Richard Mosse
Broken Spectre

Tracy Valcourt
PHI Centre, Montréal
May 22–September 15, 2024
Richard Mosse
Richard MosseBroken Spectre, video still, 2024.
Photo: courtesy of the artist & Jack Shainman Gallery, New York
PHI Centre, Montréal
May 22–September 15, 2024
[En anglais]

I will not talk about the “terrible beauty” of Richard Mosse’s Broken Spectre (2022), a seventy-four-minute immersive video installation documenting ecocide in the Brazilian Amazon. As anyone familiar with his work knows, Mosse is adept at activating the Romantic sublime through contemporary technology, as he balances visual information on the laser-sharp edge that divides the constituent parts of sublimity: fear and enchantment. In the film, there are potent forms of both. Broken Spectre carries aesthetic vestiges of Mosse’s prior projects, such as the colour palette that blooms and fades from the bubble-gum pink encoding the foliage of the Democratic Republic of Congo in The Enclave (2012–13) and the ghostly pallor of Incoming (2014–17),which measured life force through the body heat of migrants facing extreme environmental conditions. In the present work, the colour spectrum continues to serve a joint indexical aesthetic purpose in depicting relationships among living things, lenses, and light in an attempt to tell the immense story of climate change.
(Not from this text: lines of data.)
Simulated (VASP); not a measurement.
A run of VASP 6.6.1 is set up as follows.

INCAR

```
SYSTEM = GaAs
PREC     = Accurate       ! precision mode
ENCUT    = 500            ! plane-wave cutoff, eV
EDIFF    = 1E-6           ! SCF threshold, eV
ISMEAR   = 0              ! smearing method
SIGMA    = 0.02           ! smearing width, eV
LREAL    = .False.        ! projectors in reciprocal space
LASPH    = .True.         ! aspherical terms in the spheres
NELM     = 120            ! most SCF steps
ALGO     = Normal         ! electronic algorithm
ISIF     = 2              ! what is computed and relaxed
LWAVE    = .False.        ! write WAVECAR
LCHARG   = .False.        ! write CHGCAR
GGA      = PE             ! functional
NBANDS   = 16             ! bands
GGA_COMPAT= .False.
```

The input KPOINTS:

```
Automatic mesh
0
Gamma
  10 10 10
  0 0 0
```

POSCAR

Other constants exist, such as Mosse’s collaboration with cinematographer Trevor Tweeten and composer Ben Frost; his subversion of surveillance technology; and his tackling of large-scale conceptual problems. However, this film surpasses all of Mosse’s previous works in the palpable display of his discomfort with the power dynamic between photographer and subject and his acknowledgment of the former’s contribution to the colonial paradigm at the foundation of the Western landscape tradition, in which perspective and aesthetics have inscribed the signature of empire both pictorially and physically.